Setting up for xAOD¶
To use FuncADL with Atlas xAOD the dataset/sample being used needs to be specified. To do this it is useful to setup a datatype for passing samples to the ServiceX frontend.
Setting up Samples¶
When passing samples to the ServiceX frontend, it is convenient to use a simple data structure that contains the name of the sample, the dataset location, and the codegen to use. This will allows easy management and reference of the samples in the analysis.

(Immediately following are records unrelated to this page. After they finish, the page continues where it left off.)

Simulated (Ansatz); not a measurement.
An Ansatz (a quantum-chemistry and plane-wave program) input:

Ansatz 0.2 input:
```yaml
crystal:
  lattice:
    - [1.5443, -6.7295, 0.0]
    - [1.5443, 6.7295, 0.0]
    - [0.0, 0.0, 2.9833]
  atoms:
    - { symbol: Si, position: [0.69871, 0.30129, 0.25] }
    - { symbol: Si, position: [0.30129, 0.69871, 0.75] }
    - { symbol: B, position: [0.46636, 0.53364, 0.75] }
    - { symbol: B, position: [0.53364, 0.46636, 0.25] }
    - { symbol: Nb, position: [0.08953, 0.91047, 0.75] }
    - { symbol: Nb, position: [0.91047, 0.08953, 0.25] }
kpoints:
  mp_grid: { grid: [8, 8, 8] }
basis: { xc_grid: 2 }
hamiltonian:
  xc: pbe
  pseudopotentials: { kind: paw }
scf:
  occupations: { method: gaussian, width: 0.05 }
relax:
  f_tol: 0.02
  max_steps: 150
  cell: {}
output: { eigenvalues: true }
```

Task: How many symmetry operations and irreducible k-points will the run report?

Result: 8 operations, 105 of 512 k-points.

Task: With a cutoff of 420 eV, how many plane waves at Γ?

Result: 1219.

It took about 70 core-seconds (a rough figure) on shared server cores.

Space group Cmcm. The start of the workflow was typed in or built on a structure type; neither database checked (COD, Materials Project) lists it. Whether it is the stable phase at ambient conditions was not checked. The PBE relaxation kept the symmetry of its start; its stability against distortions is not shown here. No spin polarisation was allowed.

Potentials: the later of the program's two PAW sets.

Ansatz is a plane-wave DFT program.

from dataclasses import dataclass
from typing import List, Union
@dataclass
class sample:
"Location of data sample"
# Shorthand name
name: str
ds: Union[List[str], str]
# Codegen
codegen: str
Now that a datatype is setup to make it easier to define samples a list of samples that is used in the analysis can be created:
from servicex import dataset as servicex_dataset
_samples = {
"ds_physlite": sample(
name="physlite",
ds = servicex_dataset.FileList(["root://eospublic.cern.ch//eos/opendata/atlas/rucio/mc20_13TeV/DAOD_PHYSLITE.37622528._000013.pool.root.1"]),
codegen="atlasr25"
),
"ds_phys": sample(
name="phys",
ds = servicex_dataset.Rucio("mc23_13p6TeV:mc23_13p6TeV.902046.QBHPy8EG_QBH_photonjet_n1_Mth7000.deriv.DAOD_PHYS.e8557_e8528_s4162_s4114_r14622_r14663_p6026_tid37642334_00"),
codegen="atlasr25",
),
}
Then these can be mapped to variables to make it easier to reference them later:
ds_physlite = _samples["ds_physlite"]
ds_phys = _samples["ds_phys"]
Getting Data from ServiceX¶
Now that the samples have been defined they are ready to be passed to ServiceX deliver() to get the files from the ServiceX backend. To make it easier later a function can be defined that will take a sample and return the data:
from servicex_analysis_utils import to_awk
from servicex import deliver
def get_data(query, s: sample):
"""Sends request for data to servicex backend.
Args:
query: FuncADLQueryPHYSLITE
s (sample): The sample to create
Returns:
List of files returned from servicex backend
"""
spec = {
'Sample': [{
'Name': s.name,
'Dataset': s.ds,
'Query': query,
'Codegen': s.codegen,
}]
}
# Get the files from the ServiceX backend
files = deliver(spec, servicex_name="servicex")
assert files is not None, "No files returned from deliver! Internal error"
# Get the data into an awkward array
data = to_awk(files)
# For these examples we are only using one sample, so we return just the array, not the dictionary.
return data[s.name]
This example uses the to_awk() function from servicex_analysis_utils.to_awk. This takes the list of files that are from ServiceX and returns an awkward array.